Monday, July 12, 2010

Joy in the Morning?

[Note: My essay from The Liguorian is now posted to my website (click on "essays"). If you are new to my blog, that essay is a good place to see my perspective. If you are unfamiliar with the rosary or how it is prayed, see prior posts for the prayers, framework, and biblical references.]

Up to now, I have been quite the pedant here, didactically telling you what to do to and how to do it. While that's certainly fun and all, not to mention easier, I now step out uncertainly into the realm of prayer. Away from how toward why and what, from the quantitative to the qualitative, from works to faith.

We think of prayer as a means to communicate with God, but the word communication indicates sharing, listening--dialogue, not monologue. However, if you look up prayer in the Oxford English Dictionary (Queen Mother of all dictionaries), every definition has to do with entreaty, with asking God's help. Take it a step further and you have the one-way conversation we all fear, where you can just see God playing Celestial Solitaire, jamming with the iPod while you blather on. If you Google the word, though, you get the more connotative, intuitive meaning of prayer as communication with God. Which brings us to the central problem of prayer: How can we differentiate God's voice from our own? When I talk about my day with God as though God were a friend, how can I be certain that the responses I think I hear come from God and not from my own ever-present, insistent, strident imagination clamoring for attention?

That is where the rosary helps me to transcend my selfish, mucked-up narrow view. So now, on to the Joyful Mysteries, one at a time (just the first one today, though): The Annunciation, wherein the angel Gabriel announces that Mary has been chosen as Theotokos, God-bearer. Quite an honor, especially for a humble girl living under the hairy thumb of Roman occupation.

We Protestants tend to think about Jesus' birth in December, mostly, when it's easy to see and feel the joy in this scene, the hope. Mama to the Messiah! Does it get any better than that? Within the context and excess of our modern Christmas orgies, this angelic visit glitters with starry-eyed optimism. Until I began to pray the rosary, I never really looked at it from Mary's view, immersed as I always was with the holiday hoopla.
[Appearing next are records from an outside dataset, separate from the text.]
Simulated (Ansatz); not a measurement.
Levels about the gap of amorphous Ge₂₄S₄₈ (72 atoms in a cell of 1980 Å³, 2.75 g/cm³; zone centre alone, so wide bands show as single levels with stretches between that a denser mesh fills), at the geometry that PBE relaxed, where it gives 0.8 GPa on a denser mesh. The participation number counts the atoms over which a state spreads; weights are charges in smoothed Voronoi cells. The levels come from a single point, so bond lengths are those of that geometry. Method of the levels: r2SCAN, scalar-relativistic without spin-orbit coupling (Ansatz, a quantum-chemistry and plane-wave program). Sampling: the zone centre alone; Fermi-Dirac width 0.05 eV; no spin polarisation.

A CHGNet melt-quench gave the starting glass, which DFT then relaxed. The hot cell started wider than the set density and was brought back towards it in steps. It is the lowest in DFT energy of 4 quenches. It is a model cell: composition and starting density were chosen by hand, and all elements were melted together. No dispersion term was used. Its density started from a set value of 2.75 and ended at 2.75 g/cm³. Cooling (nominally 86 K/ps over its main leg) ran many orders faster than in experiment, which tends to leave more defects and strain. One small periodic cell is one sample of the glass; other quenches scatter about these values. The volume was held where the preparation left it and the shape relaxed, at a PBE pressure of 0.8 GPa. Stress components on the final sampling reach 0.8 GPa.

She's young, we know that, probably no more than 13 or 14. A virgin still, promised in marriage to a man much older. Poor. Jewish. Born into oppression, this girl-child finds herself facing an unplanned pre-marriage pregnancy. Her thoughts, at first anyway, had to be skeptical. We get a glimpse of her spunk when she reminds the angel that she is a virgin, but before Gabriel heads back to heaven, this courageous young woman graces us with that handmaiden of the Lord thing. We see her spirit as well as her spunk.

In a temporal world with limited choices, hemmed in by gender, ethnicity, and poverty, Mary says yes to Gabriel, yes to God. It's not logical. It's not rational. I'm glad she's not my daughter. But I love the girl's sweet, steely defiance.

The Annunciation is pregnant (pardon the pun:) with meaning.

What do you think of when you remember the angel's night-time visit to Mary?